Commission appreciates Islamabad for progress on labour laws, climate change

SAMAA | - Posted: Sep 23, 2021 | Last Updated: 1 month ago
SAMAA |
Posted: Sep 23, 2021 | Last Updated: 1 month ago

Photo: AFP

The European Commission has decided to maintain the Generalized Preferential System-Plus (GSP+) status of Pakistan. The decision comes in the backdrop of Pakistan’s efforts to ensure stability in Afghanistan.

Pakistan has emphasized engagement with the Taliban to avoid a crisis in the neighbouring country. However, the EU parliament had warned Pakistan earlier this month that its potential decision to recognize the Taliban government could cost it the preferential trade status.

The EU commission, in a statement on Wednesday, said that it had introduced six new conventions for Pakistan, mainly relating to providing greater facility to people with physical disabilities, tackling climate change and child labour. 

Furthermore, it also introduced new GSP rules, facilitating low-income countries.

The Commission said talks would continue with the EU-Pakistan Joint Commission.

“In the latest review, Pakistan’s individual status was not discussed,” the commission stated said, adding that the discussion revolved around “new conditions” in GSP-Plus. It observed that Pakistan had made considerable progress when it comes to labour laws and tackling climate change — two important conditions for the Commission to grant or extend a GSP Plus status.

The continuation of Pakistan’s GSP-Plus status would provide a major boost to an economic decline that began in 2017.

In March 2020, the EU extended Pakistan’s GSP plus status till 2022.

Pakistan had ratified 27 conventions before reacquiring the GSP-Plus status in 2014 and a compliance report was released periodically.

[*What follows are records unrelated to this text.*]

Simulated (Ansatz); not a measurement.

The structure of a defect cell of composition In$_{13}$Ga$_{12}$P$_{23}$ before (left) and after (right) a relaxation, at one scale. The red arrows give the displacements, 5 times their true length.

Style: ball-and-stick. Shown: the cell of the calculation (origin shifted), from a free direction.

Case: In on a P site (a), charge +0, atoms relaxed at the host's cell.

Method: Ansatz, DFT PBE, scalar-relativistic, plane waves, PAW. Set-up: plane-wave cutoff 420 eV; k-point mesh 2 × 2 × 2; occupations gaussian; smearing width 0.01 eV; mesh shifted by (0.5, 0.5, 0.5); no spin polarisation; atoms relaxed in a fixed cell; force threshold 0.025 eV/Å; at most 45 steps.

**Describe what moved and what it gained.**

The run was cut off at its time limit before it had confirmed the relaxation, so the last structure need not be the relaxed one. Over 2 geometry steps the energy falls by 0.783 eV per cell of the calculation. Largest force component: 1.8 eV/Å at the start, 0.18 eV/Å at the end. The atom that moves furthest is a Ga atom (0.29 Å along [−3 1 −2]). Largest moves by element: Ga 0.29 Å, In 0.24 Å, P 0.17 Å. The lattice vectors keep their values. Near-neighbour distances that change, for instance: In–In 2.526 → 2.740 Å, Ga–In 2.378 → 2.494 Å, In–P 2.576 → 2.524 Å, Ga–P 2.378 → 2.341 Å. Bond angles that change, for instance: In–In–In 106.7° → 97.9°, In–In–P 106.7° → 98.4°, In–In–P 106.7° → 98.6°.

The announcement ended uncertainty after the EU Parliament adopted a resolution in May this year which called for reviewing Pakistan’s GSP+ status in the wake of a surge in the use of blasphemy accusations in the country and a surge in online and offline attacks on journalists and civil society organisations.

The resolution also urged Islamabad to “unequivocally condemn” incitement to violence and discrimination against religious minorities. It also expressed concerns over prevailing anti-French sentiment in Pakistan.